Mooney International said at 6:23 PM EDT on June 14, 2026 that it had formally submitted a bid to acquire Spirit Airlines and related assets.
The Texas-based company said the proposal would combine operations involving Spirit Airlines, Mooney International and SEAir and would focus on affordable and accessible air travel while pursuing long-term growth and operational improvements.
In its announcement, Mooney said it would seek to preserve the Spirit brand if the acquisition is approved, expand affordable travel options, invest in fleet and technology improvements, support aviation jobs and tourism, and advance sustainable aviation fuel initiatives.
Spirit Airlines is headquartered in South Florida and is one of the nation’s largest ultra-low-cost carriers. It serves dozens of destinations across the United States, Latin America and the Caribbean, making network stability and brand continuity significant to hundreds of communities and to travelers who rely on low fares.
The bid, as described by Mooney, centers on integrating Spirit’s existing route network with the buyer’s operations and SEAir to broaden low-cost offerings. The company flagged investments intended to upgrade aircraft, modernize systems and accelerate sustainability work — goals that, if realized, would change how the carrier presents itself to customers and regulators.
The announcement left immediate, critical details unsaid. It did not disclose any financial terms for the proposed acquisition, nor did it offer a timeline for closing a deal. The company did not confirm whether other parties have submitted competing bids, and it did not outline the regulatory approvals that would be required before any transaction could move forward.

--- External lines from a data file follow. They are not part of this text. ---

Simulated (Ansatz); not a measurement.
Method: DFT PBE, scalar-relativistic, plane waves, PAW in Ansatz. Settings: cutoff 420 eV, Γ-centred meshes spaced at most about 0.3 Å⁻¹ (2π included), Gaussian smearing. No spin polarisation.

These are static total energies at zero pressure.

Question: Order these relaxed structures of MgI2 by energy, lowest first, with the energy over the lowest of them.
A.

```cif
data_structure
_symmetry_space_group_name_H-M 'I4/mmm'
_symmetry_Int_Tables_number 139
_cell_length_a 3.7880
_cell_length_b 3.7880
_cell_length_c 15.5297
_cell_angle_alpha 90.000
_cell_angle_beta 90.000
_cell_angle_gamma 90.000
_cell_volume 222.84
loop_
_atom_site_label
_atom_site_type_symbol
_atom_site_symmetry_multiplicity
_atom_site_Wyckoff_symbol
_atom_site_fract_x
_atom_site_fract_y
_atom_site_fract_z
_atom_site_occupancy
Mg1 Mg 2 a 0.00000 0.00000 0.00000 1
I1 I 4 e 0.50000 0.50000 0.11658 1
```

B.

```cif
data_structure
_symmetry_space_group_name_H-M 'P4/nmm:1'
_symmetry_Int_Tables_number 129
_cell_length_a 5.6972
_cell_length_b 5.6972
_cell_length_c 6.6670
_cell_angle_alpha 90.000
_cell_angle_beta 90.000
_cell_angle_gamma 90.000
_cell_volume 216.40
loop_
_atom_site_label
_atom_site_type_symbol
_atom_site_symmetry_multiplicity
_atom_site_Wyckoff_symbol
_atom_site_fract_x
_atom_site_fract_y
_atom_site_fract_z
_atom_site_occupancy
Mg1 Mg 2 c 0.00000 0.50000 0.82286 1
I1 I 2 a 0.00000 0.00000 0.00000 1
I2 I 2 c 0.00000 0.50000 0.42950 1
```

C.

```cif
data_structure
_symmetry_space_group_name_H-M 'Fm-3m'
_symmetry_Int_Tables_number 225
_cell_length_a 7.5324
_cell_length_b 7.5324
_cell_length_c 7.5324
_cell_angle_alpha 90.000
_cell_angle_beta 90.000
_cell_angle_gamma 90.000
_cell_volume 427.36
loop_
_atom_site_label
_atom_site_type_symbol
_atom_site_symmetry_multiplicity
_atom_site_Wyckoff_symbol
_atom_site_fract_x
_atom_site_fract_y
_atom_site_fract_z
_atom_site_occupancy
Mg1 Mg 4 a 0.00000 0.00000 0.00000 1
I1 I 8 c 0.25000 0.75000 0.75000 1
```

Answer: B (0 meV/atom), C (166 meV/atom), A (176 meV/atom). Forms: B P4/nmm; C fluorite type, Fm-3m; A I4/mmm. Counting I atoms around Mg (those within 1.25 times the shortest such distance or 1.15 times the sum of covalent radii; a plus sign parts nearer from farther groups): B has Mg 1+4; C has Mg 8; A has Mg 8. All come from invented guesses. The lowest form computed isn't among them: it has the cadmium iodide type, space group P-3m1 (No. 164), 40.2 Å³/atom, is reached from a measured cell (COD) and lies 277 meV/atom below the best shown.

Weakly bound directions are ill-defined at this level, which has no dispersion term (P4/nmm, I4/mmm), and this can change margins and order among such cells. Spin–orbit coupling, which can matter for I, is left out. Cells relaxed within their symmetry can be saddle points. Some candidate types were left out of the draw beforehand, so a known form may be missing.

Those omissions matter because price, timeline and regulatory strategy determine whether a deal is feasible. An offer to preserve the Spirit brand and invest in operations addresses customer and employee concerns, but without a price tag or schedule there is no clear measure of seriousness or of how quickly changes could begin.
Regulatory scrutiny can be extensive in airline takeovers, particularly when a large low-cost carrier is involved. Mooney’s statement described operational and sustainability plans but did not map the approvals it would need from aviation authorities or antitrust regulators, leaving the path from proposal to execution uncertain.
For Spirit Airlines employees, leisure and business travelers across the United States, Latin America and the Caribbean, and for airports that count on Spirit’s service, the bid is consequential in principle. The company framed the proposal around job support, tourism and economic development; whether those promises are honored will depend on what a final, binding deal actually contains.
The most immediate unanswered question is whether Mooney’s formal bid can survive the next round of scrutiny — competitive, financial and regulatory. The company has put a public marker on June 14, 2026; what follows will be negotiations, possible competing offers and a regulatory review process whose length and exact requirements are currently unknown.
Until Mooney or Spirit provide a price, a timetable, or details about regulatory strategy and potential competitors, the announcement is a starting pistol, not a finish line. The proposal could reshape ownership of one of the nation’s largest ultra-low-cost carriers, but on the facts available today its fate hinges on information Mooney has not yet provided.